India is indeed incredible. And if you don’t believe me, just ask some of the tourists who have been successfully wooed.

British tourist, wiping his brow at a juice stand in Bangalore: “It’s incredible how hot it is over here.”

American tourist, sitting in an auto-rickshaw in Mumbai: “It’s incredible how unruly the traffic is.”

Australian tourist, relaxing on a houseboat in the backwaters of Kerala: “It’s incredible how few crocodiles there are.”

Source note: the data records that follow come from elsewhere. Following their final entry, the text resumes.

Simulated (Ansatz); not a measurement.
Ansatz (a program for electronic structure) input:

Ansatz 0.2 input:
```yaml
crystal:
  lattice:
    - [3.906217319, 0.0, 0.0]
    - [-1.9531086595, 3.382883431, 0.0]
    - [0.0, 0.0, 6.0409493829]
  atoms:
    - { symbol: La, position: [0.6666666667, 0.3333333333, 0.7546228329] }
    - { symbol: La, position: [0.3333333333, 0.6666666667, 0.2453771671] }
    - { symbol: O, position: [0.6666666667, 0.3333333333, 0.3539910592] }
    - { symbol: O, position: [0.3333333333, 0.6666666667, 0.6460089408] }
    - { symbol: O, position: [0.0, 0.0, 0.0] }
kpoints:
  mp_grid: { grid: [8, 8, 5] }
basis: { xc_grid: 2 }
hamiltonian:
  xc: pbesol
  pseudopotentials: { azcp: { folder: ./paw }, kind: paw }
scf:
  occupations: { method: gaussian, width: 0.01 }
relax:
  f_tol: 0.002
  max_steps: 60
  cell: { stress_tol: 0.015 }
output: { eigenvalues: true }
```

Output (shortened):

India is incredible in many other ways, of course. It’s a country where you’ll find incredible poverty and also incredible wealth. Some of the world’s richest people live in India, the type of folks who would wonder how Bill and Hillary Clinton managed to spend only $3 million on their daughter Chelsea’s wedding—didn’t they buy enough diamond and gold jewelry to put around the necks of the elephants? Didn’t they spend a few million to ensure that a dozen Bollywood stars made appearances, not to mention a former U.S. president?

India’s wealth is evident in the huge houses you’ll see in many neighborhoods and the coterie of servants that the well-to-do employ. If you’re lucky enough to be rich in India, you’ll have someone to do your cooking, someone to do your cleaning, someone to write love letters to your wife. (A man can dream, can’t he?) But you don’t have to be rich to have domestic help in India. Even some of the maids have maids.

What’s truly incredible is the number of businesses in India. You’ll find stores and stands on the side of almost every street in the city, most operated by smalltime entrepreneurs. Now I know what the tourism guidebook meant when it said, “Don’t be surprised if you spot a few people doing their business on the street.” (But I’m still confused about the part that said, “It’s impolite to stare.”)

Very few of India’s retail outlets are franchises; most are independent businesses. McDonald’s, like other fast food chains, has expanded to India, but you won’t find the golden arches in every neighborhood—not yet, at least—and that’s a good thing. I don’t miss having a Big Mac, not when I can have a Big Dosa. An incredibly big dosa that, if I’m not careful when handling it, I might knock over the man in the next table. Many a fight has been started by a poorly handled dosa.

It’s incredible what you’ll see on the streets of India. The other day, I saw a man washing clothes on the side of a street, another man ironing clothes, and a third man standing in his underwear, saying, “Hurry up! I’m going to be late for my interview!”

I’ve seen young women wearing burkas—with only their eyes visible—and also young women wearing short skirts. And you’ll never guess which of the women were listening to Justin Bieber on their iPods.

It’s incredible how much progress India has made in the last decade or so. You can see it almost everywhere. The economy is churning, people are earning, and rupees they are burning. The people who rode bicycles to work a decade ago are now riding motorcycles, those who rode motorcycles are now driving cars, and those who drove cars are now relaxing on houseboats in Kerala.

As the country develops, it may one day be flooded with tourists. Then I won’t be surprised to see a luxury bus with the words “Intolerable India” on it. And underneath, some genius in the tourism department will include an explanation: “The mantra to shoo tourists.”